CANDYTIME - Editorial

editorial
, , ,
1

PROBLEM LINK:

Practice
Tester: Aman Nautiyal
Editorialist: Aman Nautiyal

DIFFICULTY:

MEDIUM-HARD

PREREQUISITES:

Binary search on answer, greedy.

PROBLEM:

You have n gift packets of candies and you want to give all of them to children. Of course, you don’t want to hurt anyone, so you want to minimize the difference between candies that any two children will get. In one move you can take a gift packet , and take a single candy from it and put it in any other gift packet.

You want to find the minimum difference of candies that any two children will get using not more than k moves.

EXPLANATION:

Key observation is that we can apply operations separately this means first we will apply all decrease operations, and after that apply all increase operations or vice versa. We will use following algorithm.
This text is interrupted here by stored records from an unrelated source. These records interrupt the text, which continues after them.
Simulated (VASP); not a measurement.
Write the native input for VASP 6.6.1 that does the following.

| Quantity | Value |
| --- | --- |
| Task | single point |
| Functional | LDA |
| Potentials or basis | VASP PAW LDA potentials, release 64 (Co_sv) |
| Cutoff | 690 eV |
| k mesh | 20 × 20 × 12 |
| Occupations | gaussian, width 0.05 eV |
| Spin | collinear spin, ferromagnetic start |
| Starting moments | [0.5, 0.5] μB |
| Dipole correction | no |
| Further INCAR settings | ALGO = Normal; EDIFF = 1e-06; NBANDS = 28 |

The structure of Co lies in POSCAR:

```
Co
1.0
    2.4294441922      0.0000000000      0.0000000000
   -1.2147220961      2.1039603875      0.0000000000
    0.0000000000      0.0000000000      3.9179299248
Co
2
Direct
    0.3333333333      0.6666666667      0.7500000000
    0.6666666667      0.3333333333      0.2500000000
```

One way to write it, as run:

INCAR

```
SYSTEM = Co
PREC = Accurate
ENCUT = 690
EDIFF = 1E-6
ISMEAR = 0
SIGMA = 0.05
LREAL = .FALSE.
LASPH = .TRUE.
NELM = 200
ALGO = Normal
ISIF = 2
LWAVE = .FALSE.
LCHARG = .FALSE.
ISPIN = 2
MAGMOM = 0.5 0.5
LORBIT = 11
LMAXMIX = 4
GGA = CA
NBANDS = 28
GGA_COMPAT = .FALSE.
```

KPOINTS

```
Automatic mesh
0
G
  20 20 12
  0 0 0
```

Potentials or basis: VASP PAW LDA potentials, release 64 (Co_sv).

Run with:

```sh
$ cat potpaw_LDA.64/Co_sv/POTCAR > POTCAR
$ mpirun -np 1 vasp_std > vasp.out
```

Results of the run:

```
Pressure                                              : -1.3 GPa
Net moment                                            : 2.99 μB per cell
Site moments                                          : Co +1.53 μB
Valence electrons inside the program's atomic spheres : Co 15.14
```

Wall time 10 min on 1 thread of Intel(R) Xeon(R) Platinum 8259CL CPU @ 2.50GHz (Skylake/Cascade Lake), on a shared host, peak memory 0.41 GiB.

We have to apply operations at most k times, add one to minimum number in array. We will simply binary search over minimum value after applying k operation.
Let’s see how to check if minimum will be great or equal to p. If

1<=i<=n Σ max(0,p-c[i])

, is less or equal to k then we can increase all elements to at least p. In this way we can find what will be minimum value after k operations.
Let’s say this minimum value is p. After we find it we will increase all numbers less than p to p. But there may be some operations we still didn’t apply yet, this number can be at most (n - 1),

otherwise minimum would be greater than m because we can increase all numbers equal to m by one with this number of increases.

Since minimum has to be same we just have to increase some elements in our array that equal to m. We will use same algorithm for decreasing operations.
Final answer: max_element - min_element after k operations.
Time complexity : O(N*logK)

SOLUTIONS:

Setter's Solution 
#include<bits/stdc++.h>

#define IOS ios_base::sync_with_stdio(false);cin.tie(NULL);
#define int long long int
using namespace std;


const int N=5e5+5;

int a[N];

void solve(){
	int n,k;
	cin>>n>>k;
	for(int i=0;i<n;i++){
		cin>>a[i];
	}
	int L=1,U=1e9,min_element;
	while(L<=U){
		int m=(L+U)/2;
		int t=0,z=0;
		for(int i=0;i<n;i++){
			if(a[i]<m){
				t+=m-a[i];
			}
			else{
				z+=a[i]-m;
			}
		}
		if(t<=k && z>=t){ // if it is possible to make min element = m
			L=m+1;
			min_element=m;
		}
		else{
			U=m-1;
		}
	}
	
	L=1,U=1e9;
	int max_element;
	while(L<=U){
		int m=(L+U)/2;
		int t=0,z=0;
		for(int i=0;i<n;i++){
			if(a[i]<m){
				t+=m-a[i];
			}
			else{
				z+=a[i]-m;
			}
		}
		if(z <= k && t>=z){
			U=m-1;
			max_element=m;
		}
		else{
			L=m+1;
		}
	}
	
	cout<<max_element-min_element;
	
}
signed main()
{
    IOS;
    int T=1;
    // cin>>T;
    for(int t=1;t<=T;t++)
    {
        solve();
    }
    return 0;
}